Triumphs and Failures Tuesday - Kids Say the Darndest Things
Like sands through the hourglass, so are the Tuesdays of our lives (get it?), and that means Triumphs and Failures Tuesday. It's a weekly post where I share a parenting triumph or failure, and you get to judge me with impunity. No really, let me have it in the comments!
This week, I have a failure to report (should you really be surprised?), but Xavier had a triumph!
My failure for the week is that I didn't realize that X was in "I heard what you said, so I'm going to say it, too" mode already. Little did I know that, instead of what I said going in one ear and out the other, what I said went in one ear, found a warm napping place in his memory, and out his mouth whenever he wants. Before you assume that I cursed in front of him, I didn't.
"Go away." That's what I said. That's not that bad, right?
Okay, what I actually said was "Okay X, I've fed you your snack, so now it's Daddy's turn for a snack. Go away." in an attempt to shoo him away from the kitchen and to go play. Yet, instead of him scampering off to play with his toys, he remained seated next to me, looked deep in thought, and then half-whispered, "Go away." You know, in that cute toddler voice where not all phonemes are pronounced and you don't think he said what you think he just said so you shrug it off as toddler babble because there's absolutely no possible way that he could pick something up that fast at his age, especially something so rude as the phrase "go away."
Oh, but he said it. How do I know? Because he says it to me whenever he's mad, and he literally wants me to go away. Like when I wanted him to stop playing with his toys and come to dinner. "Go away." Or when I was strapping him in to his car seat to go to school when all he wanted to do was watch YouTube videos on my iPad. "Go away!" Or, this past evening, when he was tired, he was angry at me for making him take a bath, he was vigorously kicking me in the stomach as I dried him on the bed afterwards, and fat tears were streaming down his face. "Go away! Go away! Go away!"

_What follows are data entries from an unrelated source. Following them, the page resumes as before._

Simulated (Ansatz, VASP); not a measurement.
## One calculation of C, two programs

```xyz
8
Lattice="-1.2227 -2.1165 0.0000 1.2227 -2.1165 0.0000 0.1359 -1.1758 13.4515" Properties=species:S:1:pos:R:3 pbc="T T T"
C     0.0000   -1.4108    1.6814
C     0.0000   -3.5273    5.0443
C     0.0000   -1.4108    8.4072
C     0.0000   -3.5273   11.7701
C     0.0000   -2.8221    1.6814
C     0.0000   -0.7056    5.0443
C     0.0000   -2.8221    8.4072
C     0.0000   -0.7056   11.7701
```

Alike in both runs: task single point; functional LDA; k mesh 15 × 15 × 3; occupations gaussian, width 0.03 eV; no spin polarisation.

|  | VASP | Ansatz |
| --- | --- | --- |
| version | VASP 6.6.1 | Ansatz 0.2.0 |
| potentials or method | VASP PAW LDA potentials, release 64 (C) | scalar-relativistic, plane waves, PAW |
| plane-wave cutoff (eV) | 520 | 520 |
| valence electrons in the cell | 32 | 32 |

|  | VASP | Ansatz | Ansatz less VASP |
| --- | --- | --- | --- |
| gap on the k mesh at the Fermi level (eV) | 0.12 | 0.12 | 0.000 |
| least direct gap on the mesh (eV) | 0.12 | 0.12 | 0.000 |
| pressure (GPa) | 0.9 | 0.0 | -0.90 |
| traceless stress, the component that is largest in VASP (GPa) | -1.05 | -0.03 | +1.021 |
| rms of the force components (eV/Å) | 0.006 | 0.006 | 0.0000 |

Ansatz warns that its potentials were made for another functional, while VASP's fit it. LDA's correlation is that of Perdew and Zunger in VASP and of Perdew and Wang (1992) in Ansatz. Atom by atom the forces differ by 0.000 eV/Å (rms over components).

His words sting a little more than I thought they would because I felt like, up until now, he's always wanted me to be around. Granted, he's a toddler. He's probably just feeling some very strong negative emotions mixed with fatigue. He doesn't really want me to go away, right? Yet, I feel hurt (yes, I do realize that I better toughen up because he's going to say and do a lot worse than that). And I feel guilty because I'm the one who equipped him with those words.
However, X’s learning and using those words have yielded an unintended benefit. One day, as I was preparing dinner, Laya and X were sitting on the couch in the living room. X was looking through a book, and Laya was busy doing something on her cellphone. Out of the blue, he told her, "Go away!" When she asked X what he meant, he pushed her cellphone to the side of her and repeated "go away!" He wanted to spend some quality time with her without the distraction of a cellphone. Maybe it wasn't that bad that X learned that phrase after all.